13.9 Notices. All notices permitted or required under this Agreement shall be in writing, and shall be delivered in person, by overnight courier or express delivery service, or by first class, registered or certified mail, postage prepaid to the address identified on the preamble of this Agreement or any other address notified in writing.
13.10 Governing Law. This Agreement and all matters arising out of or relating to this Agreement will be governed by the laws of the State of California, without regard to its conflict of law provisions. Any legal action or proceeding relating to this Agreement will be brought exclusively in the state or federal courts located in the Northern District of California in the City and County of San Francisco, and the parties irrevocably consent to personal jurisdiction and venue therein. In any action or proceeding arising under this Agreement, the prevailing party will be entitled to recover reasonable costs and attorneys’ fees. The parties acknowledge and agree that any unauthorized disclosure or use of a party’s confidential information or intellectual property would cause such party irreparable harm for which monetary damages would be inadequate. Accordingly, in the event of such a disclosure or use, the aggrieved party may seek injunctive or other equitable relief to enforce this Agreement in addition to any available legal remedies.
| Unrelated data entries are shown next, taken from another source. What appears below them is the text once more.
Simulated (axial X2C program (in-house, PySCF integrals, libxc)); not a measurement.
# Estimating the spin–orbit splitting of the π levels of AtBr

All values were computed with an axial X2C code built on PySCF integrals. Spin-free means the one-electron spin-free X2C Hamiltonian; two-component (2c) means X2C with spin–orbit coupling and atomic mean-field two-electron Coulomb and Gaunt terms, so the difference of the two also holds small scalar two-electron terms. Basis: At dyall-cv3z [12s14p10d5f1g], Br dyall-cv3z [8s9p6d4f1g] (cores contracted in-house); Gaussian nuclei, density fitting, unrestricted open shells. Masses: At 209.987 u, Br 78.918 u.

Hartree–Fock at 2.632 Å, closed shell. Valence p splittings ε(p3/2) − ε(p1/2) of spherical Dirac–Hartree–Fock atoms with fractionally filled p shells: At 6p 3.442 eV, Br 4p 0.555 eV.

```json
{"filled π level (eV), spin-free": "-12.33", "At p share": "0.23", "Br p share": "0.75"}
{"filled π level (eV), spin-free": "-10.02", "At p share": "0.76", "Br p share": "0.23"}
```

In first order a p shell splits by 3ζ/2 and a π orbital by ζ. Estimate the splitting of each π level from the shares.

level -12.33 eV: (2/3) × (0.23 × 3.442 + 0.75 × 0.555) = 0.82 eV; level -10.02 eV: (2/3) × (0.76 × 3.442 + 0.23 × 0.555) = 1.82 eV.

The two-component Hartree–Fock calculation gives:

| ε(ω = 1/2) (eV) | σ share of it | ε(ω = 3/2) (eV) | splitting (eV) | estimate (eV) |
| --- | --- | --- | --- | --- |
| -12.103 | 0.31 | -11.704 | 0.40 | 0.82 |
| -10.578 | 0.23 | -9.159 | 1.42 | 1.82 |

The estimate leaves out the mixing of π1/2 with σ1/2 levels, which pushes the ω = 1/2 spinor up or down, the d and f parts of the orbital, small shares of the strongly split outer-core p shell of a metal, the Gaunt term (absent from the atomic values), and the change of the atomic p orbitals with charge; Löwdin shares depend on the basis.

13.11 Relationship Between the Parties. Nothing in this Agreement will be construed to create a partnership, joint venture or agency relationship between the parties. Neither party will have the power to bind the other or to incur obligations on the other’s behalf without such other party’s prior written consent.
13.12 No Third-Party Beneficiaries. This Agreement is intended for the benefit of the parties hereto and their respective permitted successors and assigns, and is not for the benefit of, nor may any provisions hereof be enforced by, any other person, including without limitation Customers.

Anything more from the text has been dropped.